Questions about Xbox One's ESRAM & Compute

It's from the Edge article they never said which dev it was.

As most dev/publishers are currently under NDA's with MS and PS4, most figured the devs in the Edge article would have most likely been Indies which would have a higher likelihood of having no prior experience with ESRAM or EDRAM from the 360. If you drop PC experience into the PS4 and X1, then you will get most immediate and higher rate of initial return on the PS4. Throw in that MS might be behind on their drivers (which has been alluded to via numerous sources), and the timing of when the Edge interviews took place, and there probably wasn't much API level support for utilizing the ESRAM as well.

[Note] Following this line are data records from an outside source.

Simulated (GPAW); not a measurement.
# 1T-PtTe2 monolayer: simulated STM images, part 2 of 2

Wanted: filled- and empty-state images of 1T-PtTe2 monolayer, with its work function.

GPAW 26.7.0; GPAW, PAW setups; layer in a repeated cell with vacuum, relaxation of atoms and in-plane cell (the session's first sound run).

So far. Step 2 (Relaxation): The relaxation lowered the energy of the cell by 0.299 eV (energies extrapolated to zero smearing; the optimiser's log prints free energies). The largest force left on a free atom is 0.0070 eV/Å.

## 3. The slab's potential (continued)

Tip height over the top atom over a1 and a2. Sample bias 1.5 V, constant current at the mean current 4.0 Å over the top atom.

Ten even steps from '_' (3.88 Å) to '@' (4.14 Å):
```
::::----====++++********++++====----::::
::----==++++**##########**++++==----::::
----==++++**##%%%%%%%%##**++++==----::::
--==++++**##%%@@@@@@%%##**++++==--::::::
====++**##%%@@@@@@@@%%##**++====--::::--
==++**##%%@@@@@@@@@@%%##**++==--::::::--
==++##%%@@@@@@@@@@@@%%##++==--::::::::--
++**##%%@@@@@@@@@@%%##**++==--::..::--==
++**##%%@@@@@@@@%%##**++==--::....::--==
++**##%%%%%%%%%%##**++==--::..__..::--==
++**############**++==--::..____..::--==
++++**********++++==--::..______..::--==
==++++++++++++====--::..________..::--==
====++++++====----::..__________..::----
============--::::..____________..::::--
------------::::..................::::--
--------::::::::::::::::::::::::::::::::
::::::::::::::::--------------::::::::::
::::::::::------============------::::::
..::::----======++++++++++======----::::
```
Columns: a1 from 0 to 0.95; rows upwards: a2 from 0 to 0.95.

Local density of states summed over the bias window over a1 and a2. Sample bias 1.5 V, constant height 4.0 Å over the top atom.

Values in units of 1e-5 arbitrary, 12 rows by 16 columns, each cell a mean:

I'm not so sure ESRAM will be an issue with teams at UBI, EA, etc..
 
of course it will be an issue...larger dev houses just have more resources to throw at obfuscated memory design than indies
 
of course it will be an issue...larger dev houses just have more resources to throw at obfuscated memory design than indies

Yes, meant to have "not as much of an issue", but do not have edit capabilities yet. ;)

At the end of the day, the extra work with ESRAM can provide some huge benefits however, so it is something that is worth taking the effort for, but MS also needs to keep updating their support around it so as to make it achievable and desirable to Indies and smaller dev teams as well.
 
I'm more interested in questions of bus contention, as data has to be moved. Everyone keeps adding bandwidth numbers without any consideration for the reads and writes to and from DDR3.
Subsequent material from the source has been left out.